Viacom Splits

Less than two months after Clear Channel Communications announced it would shed its live entertainment arm, media giant Viacom has jumped on the de-consolidation bandwagon with the news that it will split into two entities.

In a move that effectively undoes the company’s 1999 acquisition of CBS Corp., Viacom’s board approved a plan to break up the company in a tax-free spinoff to be completed in the first quarter of 2006.

One company, led by Viacom co-president Tom Freston, will retain the Viacom name and ownership of MTV, VH1, BET, Nickelodeon, CMT and other cable networks as well as the Paramount movie studio.

Les Moonves, Viacom’s other co-president, will head the second company, which will be known as CBS Corp. and will include the CBS and UPN networks, Infinity Radio, outdoor advertising, and other radio and television properties.

Moonves and Freston will still report to Viacom CEO Sumner Redstone, who will remain chief shareholder and chairman of the board.

The announcement came a day after the company said it would sell its Canadian movie theatre chain.

By operating as two more focused entities, the company hopes to rekindle investors’ interest and revive its waning stock prices. Investors interested in high-growth businesses will be attracted to MTV Networks, while those interested in a more slow but steady rate of return will buy CBS stock, the company said. The bigger-is-better ethos of companies like Viacom and CCC has begun to lose popularity as investors question the value of keeping a variety of often unrelated businesses under one roof.

In an interview with the Los Angeles Times, Redstone said his company is simply adapting to a new business atmosphere.

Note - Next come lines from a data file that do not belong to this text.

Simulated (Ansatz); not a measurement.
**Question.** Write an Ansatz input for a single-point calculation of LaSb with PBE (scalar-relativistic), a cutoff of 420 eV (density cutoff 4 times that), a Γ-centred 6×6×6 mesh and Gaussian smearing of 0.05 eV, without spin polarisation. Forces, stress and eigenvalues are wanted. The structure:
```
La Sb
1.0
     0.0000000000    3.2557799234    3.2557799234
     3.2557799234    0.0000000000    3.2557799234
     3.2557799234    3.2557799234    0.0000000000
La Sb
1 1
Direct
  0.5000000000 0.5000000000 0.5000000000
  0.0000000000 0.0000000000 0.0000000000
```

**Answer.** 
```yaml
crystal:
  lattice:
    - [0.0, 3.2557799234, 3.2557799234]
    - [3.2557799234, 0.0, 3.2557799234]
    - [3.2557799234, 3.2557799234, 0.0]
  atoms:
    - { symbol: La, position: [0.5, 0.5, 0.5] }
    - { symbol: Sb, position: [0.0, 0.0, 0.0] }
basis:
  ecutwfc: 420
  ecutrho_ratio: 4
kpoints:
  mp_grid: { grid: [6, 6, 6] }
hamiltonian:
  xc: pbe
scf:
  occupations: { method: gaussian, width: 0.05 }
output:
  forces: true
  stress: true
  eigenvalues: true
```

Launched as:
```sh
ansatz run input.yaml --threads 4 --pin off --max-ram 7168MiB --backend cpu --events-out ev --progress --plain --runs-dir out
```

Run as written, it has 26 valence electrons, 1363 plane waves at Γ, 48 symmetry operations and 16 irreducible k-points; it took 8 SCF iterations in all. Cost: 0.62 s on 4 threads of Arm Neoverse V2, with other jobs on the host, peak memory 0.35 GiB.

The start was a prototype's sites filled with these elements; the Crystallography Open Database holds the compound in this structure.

“These businesses are different,” he told the paper. “We’ve realized as much of the synergies as we’re going to.”

The 2000 merger with CBS was “a good deal,” Redstone said, “but the world has changed … . The world of the conglomerate has passed.”

He told the paper he expects MTV Networks to continue to grow aggressively with expansion overseas, particularly in China, and said CBS’ outdoor advertising business could potentially grow by “20 percent a year.”